Closed Maybewuss closed 5 years ago
Hi @Maybewuss, to answer your questions:
(1) Entity masking and overfitting issue: I think an example may better illustrate this:
(Albert Einstein) was born in [Germany] in 1879.
Here let's say that "Albert Einstein" is the subject, "Germany" the object entity, and a "per:country_of_birth" relation between them. A model directly trained on this data without entity masking may learn the correlation (or so-called "dataset bias") between "Einstein" or "Germany" and the output relation "per:country_of_birth", instead of solely focusing on the textual evidence "was born in". A dangerous outcome of learning this correlation is that at test time, the model may predict "per:country_of_birth" whenever it sees "Einstein" and "Germany" and vice versa, which is not what we want. In fact data biases like this exists in almost any dataset, including TACRED.
On the contrary, when entity masking is applied, the above example becomes:
(Subject-PERSON) was born in [OBJ-COUNTRY] in 1879.
Now neither the actual subject or object entity is exposed to the model during training. As a result, the model has to focus on the entity types and the textual evidence "was born in" to make its prediction, resulting in better generalizability to unseen examples at test time.

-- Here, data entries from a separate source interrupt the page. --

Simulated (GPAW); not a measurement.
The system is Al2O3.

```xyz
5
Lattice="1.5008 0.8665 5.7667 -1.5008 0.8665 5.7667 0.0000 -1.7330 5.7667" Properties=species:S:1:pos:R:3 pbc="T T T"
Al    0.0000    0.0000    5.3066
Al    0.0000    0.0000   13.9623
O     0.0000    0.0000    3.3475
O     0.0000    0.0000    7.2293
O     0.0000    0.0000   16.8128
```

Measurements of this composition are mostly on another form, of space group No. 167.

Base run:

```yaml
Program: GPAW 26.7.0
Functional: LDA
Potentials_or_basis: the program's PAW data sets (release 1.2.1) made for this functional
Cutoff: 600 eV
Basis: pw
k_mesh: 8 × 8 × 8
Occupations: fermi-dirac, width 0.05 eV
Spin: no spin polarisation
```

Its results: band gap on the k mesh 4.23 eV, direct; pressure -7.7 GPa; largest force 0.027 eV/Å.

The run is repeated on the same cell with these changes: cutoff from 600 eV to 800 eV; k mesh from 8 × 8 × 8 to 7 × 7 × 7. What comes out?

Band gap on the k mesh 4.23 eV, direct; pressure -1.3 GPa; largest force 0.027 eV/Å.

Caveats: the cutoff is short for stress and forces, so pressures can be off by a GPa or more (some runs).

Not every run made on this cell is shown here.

(2) Data processing pipeline: I think https://github.com/yuhaozhang/tacred-relation/issues/9 may be helpful?
Thanks. But when entity masking applied, how do you ensure that the model's concerned is the textual evidence "was born in" instead of "(Subject-PERSON)" and "[OBJ-COUNTRY]".Maybe at test time, the model always predict "per:country_of_birth" whenever it sees "(Subject-PERSON)" and "[OBJ-COUNTRY]" . In other word, if there are many sentences which contain "(Albert Einstein) was born in [Germany] in 1879." in the training data, the model may overfit, but I think the sentence contain "Einstein" and "Germany" can't entail a "per:country_of_birth" relation between them. So why the model learn the 'dataset bias'.
Imagine after deployment your model sees such an example:
(Krüger) was born in [Germany] in 1980.
Now since "Krüger" was never seen during training, it might be recognized by many neural models as an \<UNK> token. As a result, models that were trained without entity masking may fail to generalize to this example. However, with entity masking this example will appear just as the previous example seen during training time.
In fact we ran an experiment like this with the SemEval dataset in Sec 6.4 of this paper. In short, we trained a relation extraction model without entity masking and at test time, we replaced all subj and obj entities with \<UNK> tokens to simulate the scenario where the entities were never seen during training. The model's test performance drops drastically from 83.6 F1 to 62.4, showing a hard time generalizing to sentences with unseen entities.
In the paper 4.2 section, you say this precessing step helps (1) provide a model with entity type information, and (2) pre- vent a model from overfitting its predictions to specific entities.But i think it may lead overfitting easily instead of preventing because the original subject entity and object entity should be various, while after this precessing, they are masked to some special tokens and whether the number or the form of special tokens is not as ample as original tokens. So why this precessing step can prevent a model from overfitting? Anther question is if I feed a new text to this model, I have to recognize name entity in the text, how to do that if I don't use Stanford CoreNLP? By the way, can this model be applied to other datasets or real-life scenario? Thanks and God bless.